The Z. Smith Reynolds Foundation in Winston-Salem has become North Carolina’s most influential private patron for smart growth, The News & Observer reported Oct. 19.
The $500 million-asset foundation has invested hundreds of thousands of dollars in growth-related projects.
It also has brought planners together, spurred discussion among politicians and people, commissioned a Brookings Institution agenda for the state and created a statewide advocacy group, the N.C. Smart Growth Alliance.
But some people worry that the foundation’s interest in growth may fade because the staff that made the issue a priority will be gone by the end of the year, the newspaper said.
The Smart Growth Alliance, which tries to boost cooperation between environmentalists and people who work with the poor, grew out of meetings that the foundation organized two years ago to get people throughout the state to talk about growth and its impact in their communities.
The foundation gave $100,000 to get the alliance started.
Other grants include $50,000 to the state to support the campaign by Gov. Jim Hunt campaign to protect 1 million acres of land over the next decade, and $30,000 to the Center for Urban and Regional Studies at the University of North Carolina at Chapel Hill to fund a symposium on growth.
Now, however, the foundation’s senior program staff is breaking up.

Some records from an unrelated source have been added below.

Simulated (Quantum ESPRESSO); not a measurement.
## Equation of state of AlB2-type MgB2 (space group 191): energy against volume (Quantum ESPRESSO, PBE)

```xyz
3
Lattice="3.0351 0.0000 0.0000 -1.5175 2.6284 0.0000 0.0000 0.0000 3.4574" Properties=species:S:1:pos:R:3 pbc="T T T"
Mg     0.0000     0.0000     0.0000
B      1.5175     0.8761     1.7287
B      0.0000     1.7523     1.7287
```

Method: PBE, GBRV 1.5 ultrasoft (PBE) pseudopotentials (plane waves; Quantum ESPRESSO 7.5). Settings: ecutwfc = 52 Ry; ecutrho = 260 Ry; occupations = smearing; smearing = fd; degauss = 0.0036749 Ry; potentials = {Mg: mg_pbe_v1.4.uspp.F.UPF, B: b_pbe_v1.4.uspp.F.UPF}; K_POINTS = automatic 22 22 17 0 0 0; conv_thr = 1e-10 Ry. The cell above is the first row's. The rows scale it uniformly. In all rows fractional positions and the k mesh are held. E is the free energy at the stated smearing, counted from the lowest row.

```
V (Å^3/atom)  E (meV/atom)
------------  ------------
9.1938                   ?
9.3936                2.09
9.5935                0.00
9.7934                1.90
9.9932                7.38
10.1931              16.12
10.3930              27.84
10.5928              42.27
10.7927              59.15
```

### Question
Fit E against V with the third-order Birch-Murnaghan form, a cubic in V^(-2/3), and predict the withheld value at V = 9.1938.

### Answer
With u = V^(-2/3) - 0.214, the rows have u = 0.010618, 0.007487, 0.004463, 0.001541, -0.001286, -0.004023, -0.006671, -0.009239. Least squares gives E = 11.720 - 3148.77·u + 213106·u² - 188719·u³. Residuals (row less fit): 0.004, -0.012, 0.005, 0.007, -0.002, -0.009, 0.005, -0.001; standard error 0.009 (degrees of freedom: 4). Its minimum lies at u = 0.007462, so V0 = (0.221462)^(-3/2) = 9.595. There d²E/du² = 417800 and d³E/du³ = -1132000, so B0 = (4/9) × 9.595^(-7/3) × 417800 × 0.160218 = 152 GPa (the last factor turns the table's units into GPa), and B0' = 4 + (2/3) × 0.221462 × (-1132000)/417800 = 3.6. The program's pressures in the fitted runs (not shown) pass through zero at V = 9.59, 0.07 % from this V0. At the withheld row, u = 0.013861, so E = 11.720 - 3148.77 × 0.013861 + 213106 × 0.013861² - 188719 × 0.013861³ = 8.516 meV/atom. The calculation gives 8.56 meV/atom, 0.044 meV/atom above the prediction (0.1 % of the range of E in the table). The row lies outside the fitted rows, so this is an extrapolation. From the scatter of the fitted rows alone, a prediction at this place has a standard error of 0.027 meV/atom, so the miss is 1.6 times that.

Executive Director Tom Lambeth and Assistant Director Joe Kilpatrick will leave at the end of the year, and program officers Valeria Lee and Peter Tavernise have taken positions with other groups.
“There’s a lot of interest in what that will mean for the foundation, said Molly Diggins, state director of the Sierra Club. “You can’t lose all that experience without signifying some sort of change.”
Lambeth’s successor, Thomas Ross, said staff changes will not diminish the foundation’s emphasis on growth issues.